Government says no to Suzuki''s plans

By Our Corporate Bureau | 21 Sep 2004

New Delhi: Accusing Suzuki of violating the joint venture agreement on Maruti Udyog, the heavy industries ministry yesterday wrote to the Foreign Investment Promotion Board (FIPB), saying that any proposal by Suzuki for an investment in these ventures should not be cleared as the government's concurrence, mandatory under existing norms has not been sought.

Minister of state for heavy industries, Santosh Mohan Deb said Suzuki's announcement, made without taking the government into confidence was tantamount to breach of "understanding" of the agreement. "This has caused a colossal loss to shareholders in terms of fall in Maruti share prices," said Dev.

Suzuki had announced that it would put up a diesel engine plant with an investment of nine billion yen (about Rs 425 crore) as well as a car assembly unit in India.

Though Suzuki chief Osamu Suzuki had said that the assembly plant would be put up by a joint venture between itself and Maruti, the stock markets perceived that Suzuki would set up its own marketing network in the country and that this would hamper Maruti's prospects. As a result, the company lost over Rs 300 crore in market capitalisation within two days of trading after the announcement was made.

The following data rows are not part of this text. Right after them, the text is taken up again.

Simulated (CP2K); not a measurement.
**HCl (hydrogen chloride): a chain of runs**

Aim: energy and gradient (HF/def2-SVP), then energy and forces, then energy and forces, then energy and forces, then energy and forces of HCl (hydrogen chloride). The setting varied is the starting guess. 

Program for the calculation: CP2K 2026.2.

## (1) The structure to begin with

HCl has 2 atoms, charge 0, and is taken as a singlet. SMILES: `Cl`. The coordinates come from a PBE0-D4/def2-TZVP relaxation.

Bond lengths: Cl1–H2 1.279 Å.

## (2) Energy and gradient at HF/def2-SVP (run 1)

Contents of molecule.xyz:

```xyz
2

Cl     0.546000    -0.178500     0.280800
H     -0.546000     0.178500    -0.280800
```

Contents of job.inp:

The initiatives taken by the government are aimed at guarding Maruti against such a possibility by making it a partner in the two ventures, the ministry said.

In its communication to the FIPB, the ministry cited the two board meetings held on March 24 and May 18 this year, where a decision was taken that all fresh investments will be undertaken by Suzuki with Maruti as a partner. "Fresh investments made without Maruti's involvement will violate the revised joint venture agreement of May 2002," the official added.